Peggy Czyzak-Dannenbaum MSc09(1976): I took a room at the School and when my husband was in the UK to visit I had to sleep on a camp bed that had seen action in the Korean War. We had a crazy life, not much less crazy than our life is now.

Rami: When it comes to the classroom, I’ve been struck by how international the faculty are. We had a Turkish economics teacher, a Bulgarian macroeconomics teacher and a marketing teacher from New Zealand. The variety of the teaching Student life and business were very different in the early days of London Business School.

Peggy: Andrew Likierman, the present Dean, taught me accounting. He had his first day at the School on my first day. I remember one traumatic moment when I was sitting at the back of his class trying to figure out whether he’d given me an alpha or a delta on my paper! Happily it turned out to be an alpha.

Why did you choose LBS?

Tony: Of all the world’s capitals, London is the most international. I love New York but it’s still an American city, whereas London’s a world city and even more so now. And the School definitely plays on that. You get an MBA that has an international element to it.

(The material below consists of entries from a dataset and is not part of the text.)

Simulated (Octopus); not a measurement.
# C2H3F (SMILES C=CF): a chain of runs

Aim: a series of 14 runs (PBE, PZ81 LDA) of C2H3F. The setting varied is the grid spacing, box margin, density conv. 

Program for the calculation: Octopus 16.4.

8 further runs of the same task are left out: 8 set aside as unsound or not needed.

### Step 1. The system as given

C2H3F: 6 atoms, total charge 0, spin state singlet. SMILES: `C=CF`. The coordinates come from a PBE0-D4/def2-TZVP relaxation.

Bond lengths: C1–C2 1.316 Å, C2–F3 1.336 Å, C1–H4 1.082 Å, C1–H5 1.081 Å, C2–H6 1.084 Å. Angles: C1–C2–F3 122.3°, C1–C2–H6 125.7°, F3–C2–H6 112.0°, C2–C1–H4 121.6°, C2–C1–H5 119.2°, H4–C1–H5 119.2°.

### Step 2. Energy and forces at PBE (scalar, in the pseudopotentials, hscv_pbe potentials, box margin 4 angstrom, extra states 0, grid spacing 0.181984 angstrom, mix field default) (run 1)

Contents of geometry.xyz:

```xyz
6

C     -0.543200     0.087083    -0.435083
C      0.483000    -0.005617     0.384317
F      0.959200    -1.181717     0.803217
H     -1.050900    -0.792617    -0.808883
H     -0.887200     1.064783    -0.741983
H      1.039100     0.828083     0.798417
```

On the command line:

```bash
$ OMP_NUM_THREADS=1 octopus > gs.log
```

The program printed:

Nisha Gheewalla MBA2015: There are other great schools but London Business School takes the ‘greatness’ to a different degree. I admittedly didn’t realise this when I applied, but what makes the School special is the benefit of the diversity in backgrounds and nationalities. It teaches you very quickly that the world isn’t black and white – there are tons of shades of grey, and the shades come up in every conversation you have.

Rami: I would say first and foremost there’s a quality aspect to London Business School. It’s known internationally for high quality education. If you’re going to travel for an MBA you really want to get into the top tier and the School is clearly in the top tier of MBA schools. London also appealed because of its location and its status as a gateway to Europe and the rest of the world. In the US you have the sense of being a little isolated and focused on America. The other thing is the diversity of the student population. We have 69 nationalities with an age range spanning 16 years. That’s just tremendous.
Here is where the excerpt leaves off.